To make sure their idea works, they ran two different "stress tests" using mathematical models:

1. The Double Shell Test: They imagined two shells of energy crashing into each other inside the black hole. In old models, this crash would cause infinite energy buildup. In their model, the crash happened, but the energy stayed finite and settled down to a specific, safe number.
2. The Ori Model: They simulated a continuous stream of rain (radiation) falling into the black hole while a shockwave moved out. Again, instead of the energy blowing up to infinity, it stabilized and settled at a value determined by the size of the inner horizon.

The Bottom Line

This paper presents a blueprint for a black hole that:

1. Has a smooth, safe center (no singularity).
2. Has an inner horizon that doesn't explode with infinite energy (no mass inflation).
3. Keeps the bending of space gentle enough that the laws of physics don't break, even for massive black holes.

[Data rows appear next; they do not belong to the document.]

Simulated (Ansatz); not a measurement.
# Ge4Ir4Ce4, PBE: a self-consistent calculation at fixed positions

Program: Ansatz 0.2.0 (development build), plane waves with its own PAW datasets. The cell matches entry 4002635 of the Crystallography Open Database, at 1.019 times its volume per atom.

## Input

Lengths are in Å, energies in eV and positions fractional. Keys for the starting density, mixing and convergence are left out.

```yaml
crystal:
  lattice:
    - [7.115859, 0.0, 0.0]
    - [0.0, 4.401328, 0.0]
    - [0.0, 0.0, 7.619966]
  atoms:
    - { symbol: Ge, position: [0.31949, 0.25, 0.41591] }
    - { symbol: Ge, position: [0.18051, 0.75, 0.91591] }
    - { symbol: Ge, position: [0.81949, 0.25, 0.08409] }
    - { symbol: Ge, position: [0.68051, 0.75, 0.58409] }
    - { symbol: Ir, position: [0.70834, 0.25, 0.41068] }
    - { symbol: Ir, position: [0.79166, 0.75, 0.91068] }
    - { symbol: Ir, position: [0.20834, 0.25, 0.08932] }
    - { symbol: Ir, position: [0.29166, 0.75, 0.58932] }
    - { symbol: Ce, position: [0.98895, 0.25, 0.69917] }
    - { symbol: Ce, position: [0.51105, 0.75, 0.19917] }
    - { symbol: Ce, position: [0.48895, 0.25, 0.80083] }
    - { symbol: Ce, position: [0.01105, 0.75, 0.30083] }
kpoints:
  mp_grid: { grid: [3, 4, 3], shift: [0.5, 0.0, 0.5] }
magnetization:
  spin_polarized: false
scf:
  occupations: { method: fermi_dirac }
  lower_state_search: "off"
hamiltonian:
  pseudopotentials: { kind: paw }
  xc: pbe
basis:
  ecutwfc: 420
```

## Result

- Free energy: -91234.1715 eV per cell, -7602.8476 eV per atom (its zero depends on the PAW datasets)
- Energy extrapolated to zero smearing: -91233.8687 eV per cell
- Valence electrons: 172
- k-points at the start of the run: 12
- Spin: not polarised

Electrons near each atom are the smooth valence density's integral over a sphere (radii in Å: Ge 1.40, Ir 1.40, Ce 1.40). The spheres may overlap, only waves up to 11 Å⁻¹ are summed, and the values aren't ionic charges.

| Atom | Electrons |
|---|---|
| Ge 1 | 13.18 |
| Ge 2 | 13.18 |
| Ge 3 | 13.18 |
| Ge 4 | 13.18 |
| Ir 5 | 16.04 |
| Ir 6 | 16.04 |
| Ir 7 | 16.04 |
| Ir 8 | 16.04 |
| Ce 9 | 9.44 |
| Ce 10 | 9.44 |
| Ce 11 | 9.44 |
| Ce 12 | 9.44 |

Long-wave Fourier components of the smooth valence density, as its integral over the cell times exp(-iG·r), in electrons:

It's like upgrading a car that used to crash into a wall (singularity) and had a steering wheel that spun out of control (inner horizon instability). The new model has a soft bumper and a steering system that locks gently, ensuring a safe ride even at high speeds.

Technical Summary

Technical Summary: Regular Black Hole with Sub-Planckian Curvature and Suppressed Exponential Mass Inflation

Problem Statement
Classical general relativity predicts spacetime singularities within black holes, indicating a breakdown of the theory in strong-field regimes. Regular Black Holes (RBHs) have been proposed as effective models to resolve these singularities, typically by modifying the deep interior to approach a regular core (e.g., Minkowski) while recovering Schwarzschild behavior at large radii. However, removing the central singularity is insufficient for physical viability. Most RBHs possess an inner (Cauchy) horizon, which is notoriously unstable due to the "mass inflation" mechanism. In standard scenarios, ingoing and outgoing radiation undergo infinite blue-shifting near the inner horizon, causing the effective internal mass to grow exponentially, potentially destabilizing the geometry and challenging semiclassical descriptions. While previous works suggested that degenerate inner horizons (with vanishing surface gravity, $\kappa_- = 0$) could soften this instability, a comprehensive model that simultaneously ensures sub-Planckian curvature for large masses and suppresses exponential mass inflation has remained a central consistency test.

Methodology
The authors construct a new static, spherically symmetric RBH metric defined by the line element $ds^2 = -f(r)dt^2 + f(r)^{-1}dr^2 + r^2d\Omega^2$. The construction is guided by four specific requirements:

1. Asymptotic Schwarzschild behavior at large $r$.
2. Regularity at the center ($r \to 0$), approaching a Minkowski core.
3. A non-extremal outer horizon ($r_+$) and a degenerate inner horizon ($r_-$) with vanishing surface gravity ($\kappa_- = 0$).
4. A curvature scale that can remain below the Planck scale everywhere, particularly in the large-mass regime.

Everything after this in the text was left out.